The three thugs assume the doll is somewhere in Sam’s basement apartment in Greenwich Village, and come up with an intricate scheme to get it back. The fact that Sam’s wife Susy is blind works to their advantage and they wait until Sam is out on a job assignment to fool the bind woman.
The smoothest talker of the crooks, Mike Talman, pretends he is one of Sam’s old Army friends to gain the trust of Susy in order to let his two accomplices in to the apartment to search for the doll. Susy is deceived into believing the doll may be incriminating evidence against her husband in a murder case, so she, at first willingly, helps to look for the doll and becomes very trusting of Mike.
Before long the behavior of the trio, causes the intelligent Susy to think that something is not right, and Susy enlists the aid of upstairs neighbor, 12 year old Gloria, to confirm her suspicions. LaVilla Middle School of the Arts student, Caroline Wernskjold is very good as Susy’s eyes and ally in her first community theatre role. Depending on what performance you see, another LaVilla Student, Ayla Combs may be performing the Gloria role.

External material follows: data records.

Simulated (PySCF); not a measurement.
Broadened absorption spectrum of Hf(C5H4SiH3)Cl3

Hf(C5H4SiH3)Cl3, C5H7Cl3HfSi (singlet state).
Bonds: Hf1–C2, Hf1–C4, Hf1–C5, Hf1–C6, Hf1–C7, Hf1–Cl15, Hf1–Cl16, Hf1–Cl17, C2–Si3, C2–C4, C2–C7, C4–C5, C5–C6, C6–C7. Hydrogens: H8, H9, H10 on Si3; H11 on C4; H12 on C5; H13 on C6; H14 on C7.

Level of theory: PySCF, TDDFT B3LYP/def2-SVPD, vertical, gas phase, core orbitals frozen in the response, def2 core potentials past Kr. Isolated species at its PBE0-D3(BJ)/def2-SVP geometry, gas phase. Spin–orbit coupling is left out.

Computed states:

Well, that is as far as I am going to take you in the plot, in case you have never seen the play but I will tell you the dark plays an important part the final several minutes of the show and the suspense is very tense and frightening, but then it is suppose to be. I heard one patron say as she left the theatre, that she was going to sleep with the light on when she got home.
It has been a dozen or more years since Rick DeSpain directed Shadowbox in this very theatre. Since then he has concentrated on his teaching career and is a member of the La Villa Middle School of the Arts faculty. DeSpain very modestly listed few of his acting credits in the program, and I remember many memorable performances on local stages. The last one was at ABET in The Rainmaker 3 or 4 years ago.DeSpain has done an awesome job of direction and casting with Wait Until Dark. Scott Peeler is the brutal Carlino, the least intelligent of the three bad guys. This is Peeler’s debut as an actor anywhere and he performed like a veteran and was very believable in every way.
Jason Hall is also making his Jacksonville debut, and nails the role of the psychopathic killer, Harry Roat Jr. to a “T”. He makes Roat a chilling and disturbing character which I am sure is quite a contrast from his real occupation as Chairman of the Creative Writing Department, at La Villa.
Zdravoko Rozic , is excellent as Mike Talman. “Z” as he is known to his friends (Yes, that first name is a challenge), is graduating from UNF in April and will be leaving for a try at an acting career in the Big Apple. In the four years he has been in Jacksonville, Rozic has developed into a first rate actor, honing his skills on community theatre stages, at FCCJ (He was a great Nazi in Good) and UNF.
Tina Moroni plays the role of blind Susy exceptionally well. She credits the ILAB (Independent Living for Adult Blind) for their assistance in preparing her for the role. Theatre Jacksonville regulars may remember her as the romantic lead in Over the River and Into the Wood several seasons back. This was her only other role on stage in Jacksonville as she has been busy in TV and film. Tina and her husband are moving to Minneapolis after this show closes, so take the opportunity see this attractive and fine actress give a terrific performance in a very demanding role.
Rounding out the cast are the two policemen in cameo roles played by Brooks Studier and Tyler Ross.
Set Designer Kelly Wagoner has created a very convincing basement apartment, complete with a kitchen, a photographer’s dark room, washing machine and the all important staircase. Technical Director/ Lighting designer Jeffery Wagoner’s unique lighting design is outstanding, especially in the finale where light and dark are combined with the action on the stage to scare the heck out of you.
Knott’s thriller has stood the test of time, but times have changed and thanks to TV and shows like CSI, Law & Order, etc audiences are much savvier about criminals and how they work. Which brings me to a suggestion. I noticed that Roat and Carlino both wore a glove and carried a hanky when touching things. Mike Tallman, also an ex-con and not one of the pillars of society, I observed touched EVERYTHING , and I do mean everything with his bare hands and probably left enough finger prints all over that apartment to start a branch of the FBI fingerprint Department in Greenwich Village. I have seen this before and I believe Talman always wore gloves. It also gives Talman a lot of little business he can do in dealing with Susy.